I believe a person can do just about anything if they set their mind to it. I hold myself to that expectation. And if there was an even more effective maxim than that, then I would have no choice but to adopt it.
Weekends? I’d work through those in an oblivious sort of way. Nights? They were for study, of course. Study, and for walking my dog, whom I was also allowed to take into work fairly often. Well, perhaps allowed isn’t the best word - you might say that I wore them down. I’m good at wearing people down. People pretend it drives them crazy but secretly I think they love looking at me through tears of frustration and knowing that I’ve won. And I might as well be perfectly honest with you, I think I find those moments emotionally enriching and rewarding somehow - I don’t know even know why, I just do.
God I love Harvard.
Anyway, back in 2009 I decided to take a hiatus from working life because I’d been going hard at it for years and wanted to go back to Australia and take a good look at everything again. I wanted to walk along leafy streets drinking cartons of iced-coffee and eating sausage rolls. I wanted to hear the currawongs singing in the morning, and to stand on a real beach, and not one of these freezing Atlantic beaches that you should only visit wearing a scarf.
I was homesick, but I’d been an itinerant most of my life: how can I explain such a homesickness? I’d never had any sense of home anywhere, just a creeping nostalgia for some Australian life. I wanted to see the trees again mostly. The jacarandas in late October. The blue sky over eucalypts. The mangos rotting in the gutters of Toowong through summer. The screech of trams in St. Kilda. The nasty glares of Brisbane bus drivers. The humid nights in North Queensland, the well-dressed evenings in South Yarra.
When you travel you are moving through both space and time, of course, which means that after a certain period you can actually feel your past expiring. It falls away from you suddenly and can never be reclaimed. People in the places you left behind become strangers to you, and once-familiar streets seem suddenly lonely. It’s a simple forlorn truth: you step outside and see another world, and then you’re different too, and after a time you can’t even return to who you were. You’ve gone on, inside of yourself. The music has changed, the people have vanished into the unknown, and those who linger there cannot fathom where you have been, what you have endured, or what new, fresh consciousness now looks back at them.
For a dozen or more reasons I didn’t really belong at Harvard, but I figured I might as well go back. If a man spends enough time not belonging … well, he can not belong just about anywhere. So back to Boston I went, and there, again, I was fortunate enough to land a job at Harvard - this time as a creative director. So I did that, and I ran a consultancy and I ran wrongcards. I also often ran five miles a day because it sucked, but when you’re done you can remember that despite all the stupidity and unfairness in the world, at least you’re not weak.
You could call all this a work-ethic if you like. It sounds more wholesome if you do.

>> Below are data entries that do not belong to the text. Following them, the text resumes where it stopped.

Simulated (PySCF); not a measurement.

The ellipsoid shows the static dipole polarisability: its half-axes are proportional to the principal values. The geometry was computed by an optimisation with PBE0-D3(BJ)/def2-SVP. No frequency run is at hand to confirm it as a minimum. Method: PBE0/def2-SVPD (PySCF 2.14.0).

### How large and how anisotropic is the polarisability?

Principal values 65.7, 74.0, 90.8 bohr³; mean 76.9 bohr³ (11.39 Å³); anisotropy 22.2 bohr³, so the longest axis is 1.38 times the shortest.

But the guilty truth is that important things weren’t getting done, notably the books I’ve been writing. In my meagre portions of spare time I write books because above all else I like to tell stories. No, above everything else I like to sit in a chair and tell wonderful stories about the things I’ve seen and the people I’ve known. No, that’s not right: even more than those things I love to sit down and write ridiculous lies that are so absurd that you can’t help but know they’re true.
And I suppose that somehow a creeping dread came over me. It crept up on me in 2011 and lingered about through the winter, like a ghost with dangerous eyes, leaned itself up against its own cold wall in every single room I entered and insinuated a leer at me. I kept glancing at calendars, hoping the ghost would make a polite excuse and vanish from my mind for a while. In the spring of last year it followed me around everywhere I went and woke me up in the middle of the night to laugh at me in the darkness.
It was time to attend to the needs of those cheerful little demons who wanted to come out into the world. The books needed doing.
So at long last I committed either the insane or heroic act; I resigned from a job that I enjoyed a great deal in the middle of a recession. The truth is that Wrongcards is more than sufficiently difficult anyway. And besides, what is the right thing to do? Well, I don’t know about you but whenever I tally up matters in my mind, rarely do these ‘right things’ like to make themselves known in advance. There are no emails from gods, filled with careful instruction, that address the specifics and schedules of our lives. People with unwavering faith in their own decisions only inspire in me an unwavering uncertainty about them, and the hope that some benevolent organisation will prevent them from getting their hands on weapons. In short, there is nothing wrong with doubt provided you never let it own you.
You simply never know all that much about what you have to do until later, and usually after you haven’t done it. It all becomes clear when you are sifting through the memories of it all and trying to organize matters into columns of momentary cleverness alongside the dense notations that scrawl around ghastly mistakes.
So on pure instinct I bought a plane ticket to Spain and arrived here in Andalusia three days ago. I’m secluded in a friend’s house writing a book. And when it’s finished I hope you’ll think it’s a funny book. For my part, I’ll worry about money the very moment it runs out, but I’m too preoccupied to think about abstract things like the future. The important thing is, well, that ghost I mentioned? He’s not here.